Jose Luna v. A. Malfi

SAB RAW, District Judge,

concurring:

I concur in the memorandum disposition. I write separately to highlight two matters that further explain the prosecutor’s testimony and why Luna is not entitled to habeas relief.

First, the prosecutor’s testimony was neither planned nor volunteered; rather, it arose in response to Detective Lowe’s unexpected disavowal of Alarcon’s statement that someone other than Luna and Picado, ie., “Wicked,” was seen with a gun around the time of the shooting. Seizing on the opportunity, Luna’s counsel made clear he would not stipulate that Alarcon mentioned “Wicked” had a gun: “I won’t stipulate those things were said. I’m going to call Mr. Enomoto to the stand.” That was a principled tactical decision, as testimony by Enomoto about “Wicked” would accentuate the potentially exculpatory evidence that “Wicked” was the other gunman, not Luna, and it would discredit Lowe’s testimony on that point. The prosecutor’s testimony was therefore not only invited, but essentially forced by Luna’s lawyer. See Darden v. Wainwright, 477 U.S. 168, 182, 106 S.Ct. 2464, 91 L.Ed.2d 144 (1986) (“the idea of ‘invited response’ is used not to excuse improper comments, but to determine their effect on the trial as a whole”).

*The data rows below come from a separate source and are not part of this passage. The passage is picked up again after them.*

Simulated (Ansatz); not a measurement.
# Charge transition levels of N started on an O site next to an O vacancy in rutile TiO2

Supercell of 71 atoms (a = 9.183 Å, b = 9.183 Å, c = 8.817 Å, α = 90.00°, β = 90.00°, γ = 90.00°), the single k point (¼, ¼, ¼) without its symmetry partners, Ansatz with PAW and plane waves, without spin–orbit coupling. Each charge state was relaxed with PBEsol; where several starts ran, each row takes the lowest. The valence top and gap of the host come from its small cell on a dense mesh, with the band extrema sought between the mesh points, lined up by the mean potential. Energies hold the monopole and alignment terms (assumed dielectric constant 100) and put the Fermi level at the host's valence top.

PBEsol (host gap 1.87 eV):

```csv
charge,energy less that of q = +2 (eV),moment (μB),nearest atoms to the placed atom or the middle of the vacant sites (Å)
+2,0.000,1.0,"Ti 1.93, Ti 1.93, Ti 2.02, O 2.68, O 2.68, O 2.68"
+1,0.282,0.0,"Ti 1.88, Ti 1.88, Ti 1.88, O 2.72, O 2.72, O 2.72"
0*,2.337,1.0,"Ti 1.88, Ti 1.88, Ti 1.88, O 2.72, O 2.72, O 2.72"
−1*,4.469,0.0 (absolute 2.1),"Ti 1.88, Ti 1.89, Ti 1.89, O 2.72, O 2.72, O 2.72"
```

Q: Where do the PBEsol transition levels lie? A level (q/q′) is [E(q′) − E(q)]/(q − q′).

Second, Alarcon’s pretrial identifications were objectively credible and consistent with all of the evidence. To start, Alar-con’s pretrial identification of Luna as the one who shot the “semi-automatic at the Black guys” was corroborated by the trial testimony of the surviving victim, who identified Luna as one of the shooters. The surviving victim also testified that Pi-cado shot him with a revolver. That testimony was consistent with Alarcon’s pretrial statement that Picado used a revolver during the shootings, including when he shot and killed one of the victims.

*943Alarcon’s pretrial identifications also were inherently unequivocal, as he actually knew Luna- and Picado — they are “cousins or [related] by marriage” to Alarcon’s wife, knew the members of the gang from prior contacts, saw the shootings, and memorialized his identifications by documenting and signing the photographs of Luna and Pica-do. Detective Lowe testified to these facts after Alarcon recanted at trial. A gang expert further explained that witnesses in gang cases commonly recant due to threats. Thus, as the California Court of Appeal stated, Alarcon’s denial at trial of his earlier identification of Luna was “inherently unbelievable” under the circumstances.

Luna was at the party when the brawl broke out between his gang and the “Black guys.” That was undisputed. The evidence also established that Luna possessed the .380 caliber semi-automatic handgun that fired the rounds at the crowd. That gun was found at his feet, seven weeks after the shooting, and the prosecutor highlighted this fact during his rebuttal closing argument. The gun had four live rounds in it when recovered from Luna. The other two rounds — the gun having a six round capacity — were found expended at the crime scene as evidenced by discarded shell casings. Alarcon’s pretrial statement that Luna had the semiautomatic handgun that was fired at, but missed, “the Black guys,” was consistent with the ballistics evidence, which established that the shell casings recovered from the scene were fired from that gun and the bullets recovered from the victims did not come from that gun.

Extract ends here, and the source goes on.